Rodents are incredibly common in the UK, and while many people think of them as living in sewers or even in laboratories, they are likely to be a lot happier if they can find a cosy corner of your garden or warm up inside your house. As a result, home infestations are not uncommon. They can be tricky to deal with, but knowing about them and how they’ve found their way in is half the battle.
While rats are generally fairly reclusive, there are usually a few ways you can tell if there are unwanted houseguests making themselves at home.
The most obvious way you can tell if there’s a problem is if you actually see a rat or a mouse. It’s fairly safe to assume that it won’t be one which has just turned up and will be running out the back door any second; if a rodent has found somewhere warm with a good supply of food and water they are likely to settle down for the long haul.
Even if you don’t see the pest itself, there are plenty of other clues. if you spot droppings, gnawed wood or cables, or you hear scurrying, it’s likely rats or mice have taken up residence.
Once you’ve found out you have a problem the next logical step is to find out how they’re getting in. Even if you manage to rid yourself of the current infestation, a new one could use the same entrance point and the cycle could continue for months or even years unless you ensure your home is properly sealed.
Usually a rat will have got in through a structural fault in your building, but this doesn’t have to be huge. A hole as small as two inches in diameter is enough to let a young rat into your house; once they’re in they might grow too large to leave. For mice a gap as small as half an inch in diameter is more than enough room to get in. Broken ventilation bricks as well as holes from old plumbing or general gaps in the brickwork could be all it takes. If you live in a semi-detached or terraced property the pests could also be coming in through one of your neighbours’ homes.
Once you’ve checked the outside walls, you can move your fridge, cooker and dishwasher. There might be gaps in between the flooring or by the skirting board which are just big enough for a little whiskered rodent. Before you start moving the furniture, it’s a good idea to open your doors. You might disturb a rat and if you’re lucky it might run straight outside.
Be sure to check under floorboards if you do find any gaps and the look in the attic as well.
So you know you have rats or mice, and you know how they’re getting in as well. Now is the time to think about getting rid of them – and stopping them from coming back. There are a number of different methods, all with varying degrees of effectiveness. Some might work better for some people than for others, and sometimes a combination of products is the best solution. Your main options are traps, poisons, or electronic devices.

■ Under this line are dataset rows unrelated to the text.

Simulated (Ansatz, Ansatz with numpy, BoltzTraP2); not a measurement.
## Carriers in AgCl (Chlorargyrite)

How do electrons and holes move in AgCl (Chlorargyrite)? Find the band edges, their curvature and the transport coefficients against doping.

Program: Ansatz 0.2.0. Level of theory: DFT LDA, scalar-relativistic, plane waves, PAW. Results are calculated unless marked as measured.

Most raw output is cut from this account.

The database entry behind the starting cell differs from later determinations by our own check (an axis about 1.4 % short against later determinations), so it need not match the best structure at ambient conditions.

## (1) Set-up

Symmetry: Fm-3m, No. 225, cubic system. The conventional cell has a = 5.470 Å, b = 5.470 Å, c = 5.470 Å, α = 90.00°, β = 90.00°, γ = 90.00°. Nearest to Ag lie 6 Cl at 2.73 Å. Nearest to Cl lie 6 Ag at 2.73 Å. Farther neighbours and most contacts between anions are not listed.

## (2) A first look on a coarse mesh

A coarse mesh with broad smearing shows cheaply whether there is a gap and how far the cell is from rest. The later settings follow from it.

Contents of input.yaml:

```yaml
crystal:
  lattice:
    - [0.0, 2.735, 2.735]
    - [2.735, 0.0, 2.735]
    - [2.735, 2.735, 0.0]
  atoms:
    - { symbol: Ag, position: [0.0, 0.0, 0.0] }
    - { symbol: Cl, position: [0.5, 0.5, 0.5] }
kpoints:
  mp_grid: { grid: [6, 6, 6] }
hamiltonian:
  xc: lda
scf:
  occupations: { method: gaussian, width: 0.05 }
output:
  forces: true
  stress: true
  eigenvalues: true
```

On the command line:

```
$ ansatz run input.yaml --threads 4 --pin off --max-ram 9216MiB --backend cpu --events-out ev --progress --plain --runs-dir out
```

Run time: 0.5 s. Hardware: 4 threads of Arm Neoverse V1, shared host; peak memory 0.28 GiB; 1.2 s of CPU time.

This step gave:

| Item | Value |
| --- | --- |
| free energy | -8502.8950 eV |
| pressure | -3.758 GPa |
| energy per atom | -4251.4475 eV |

Let’s start with poisons. These are generally considered to be the most effective way to rid your house of a rat problem, although you will need to think very carefully about how they’re used. If you have pets or children then you are almost certainly going to want to steer clear of this particular method. There is also the risk that the rodent will die somewhere you have minimal if any access to, which can make disposing of the body very tricky.
Traps are often what people think of when it comes to pest problem (a certain cartoon cat and mouse spring to mind too). You might be thinking about the sprung loaded devices with cheese which can be easily knocked and set off by the wrong creature if you’re not careful. Peanuts and chocolate in particular and considered to be excellent baits, and you can buy pet-safe mouse traps which are covered to prevent the wrong nose from setting them off. It’s worth remembering that the more traps you use, the better than chances of success.
Glue traps tend to be considered as a last resort, as you will need to check them very frequently to make sure you’re disposing of your pests humanely. They can be incredibly effective, but we would recommend trying a catch alive or a back break style trap first. Mice are very inquisitive while rats are more cautious, so depending on your particular little furry problem you might find it takes a while to get any sort of success with traps.
More recently we’ve seen the introduction of electronic control which uses either sonic or electro-magnetic fields. As the rodents dislike this sensation, they often choose to vacate the premises within a few days. While some people swear by these devices, others prefer to know that they have physically removed all traces of the rodents through catch or kill traps.